Did this result in panic-buying of the pound sterling across the GCC region? What consequences did it entail on the remittances industry? On the economy in general? These questions are answered as industry experts from The Foreign Exchange & Remittance Group, UAE Exchange and Xpress Money share their opinion on the subject matter.

Commenting on the impact of the Pound Sterling’s fall on the British economy, Mr. Rajiv Raipancholia, The Foreign Exchange and Remittance Group Secretary, said: ‘As the Pound continues to depreciate, individuals are looking for an opportunity to invest in the U.K. property market. Travel to U.K. for a holiday has become more favourable due to a weaker pound. The number of transactions for pounds’ remittances have increased but what is more important is that we have seen the amounts (volumes) grow by 15% to 20% in the last two weeks’.

Exchange houses across the GCC have witnessed a remarkable pick up in business, with many requests for transfers to the United Kingdom during the past week. 

‘The Great Britain Pound has been on a downward path post-Brexit. It hit a 31-year low last week, resulting in a loss of up to 18 per cent of its value but profitable to the Europeans residing in the GCC countries of Bahrain, Kuwait, Oman, Qatar and the United Arab Emirates. With the GCC currencies pegged to the dollar, the weakening of the Sterling has positively impacted remittances. At UAE Exchange, our remittance volume from GCC to UK showed a steep growth of 135 per cent the past week vis-‘-vis the same period during last month. Though uncertainties prevail around UK’s economic prospects outside the EU, British expats are cashing on the favorable exchange rate and remitting to their home country,’ said Promoth Manghat, Chief Executive Officer, UAE Exchange.
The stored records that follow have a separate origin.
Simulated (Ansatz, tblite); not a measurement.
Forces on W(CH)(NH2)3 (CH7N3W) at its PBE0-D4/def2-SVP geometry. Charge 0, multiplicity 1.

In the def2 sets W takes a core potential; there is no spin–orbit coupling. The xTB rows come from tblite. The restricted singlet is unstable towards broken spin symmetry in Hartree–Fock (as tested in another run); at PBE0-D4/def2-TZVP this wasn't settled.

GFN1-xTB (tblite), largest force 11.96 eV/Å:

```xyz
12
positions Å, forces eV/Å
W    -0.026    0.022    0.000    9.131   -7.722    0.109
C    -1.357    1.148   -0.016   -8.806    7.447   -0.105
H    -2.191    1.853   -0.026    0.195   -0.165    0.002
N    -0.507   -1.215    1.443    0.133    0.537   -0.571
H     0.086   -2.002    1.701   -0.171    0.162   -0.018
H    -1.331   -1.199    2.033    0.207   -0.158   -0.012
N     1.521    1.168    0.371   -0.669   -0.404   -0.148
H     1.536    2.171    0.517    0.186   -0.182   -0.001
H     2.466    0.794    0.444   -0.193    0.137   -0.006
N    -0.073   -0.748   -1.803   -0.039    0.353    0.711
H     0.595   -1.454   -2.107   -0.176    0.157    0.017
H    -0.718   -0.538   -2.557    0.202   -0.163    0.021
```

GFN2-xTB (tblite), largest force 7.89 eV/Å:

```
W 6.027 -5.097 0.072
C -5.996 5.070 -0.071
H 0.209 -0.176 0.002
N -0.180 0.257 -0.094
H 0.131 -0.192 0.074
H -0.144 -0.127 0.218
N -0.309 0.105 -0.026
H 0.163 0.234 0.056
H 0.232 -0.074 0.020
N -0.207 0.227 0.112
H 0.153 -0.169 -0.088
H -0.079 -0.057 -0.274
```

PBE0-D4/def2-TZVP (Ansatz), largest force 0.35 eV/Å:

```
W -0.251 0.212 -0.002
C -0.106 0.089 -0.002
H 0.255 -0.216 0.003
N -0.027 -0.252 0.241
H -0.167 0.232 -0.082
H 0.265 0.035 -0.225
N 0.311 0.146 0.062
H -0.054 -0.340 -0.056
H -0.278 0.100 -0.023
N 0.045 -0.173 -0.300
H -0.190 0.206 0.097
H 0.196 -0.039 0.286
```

From his side, Mr. Sudhesh Giriyan, COO, Xpress Money was quoted saying ‘Since the Brexit, the sterling pound has lost up to 18% of its value to hit 31-year lows. The pound has continued to fall against the US dollar as worries persist over UK’s economic prospects outside the EU. Treasury data shows that British expatriates worldwide, including the UAE and GCC region, are taking advantage of the weakening pound and are remitting money back home at very favorable exchange rates. As British citizens are one of the largest western expat groups in the UAE, remittances to the UK have picked up due to depreciation of the currency and we see this trend continuing in the coming days.’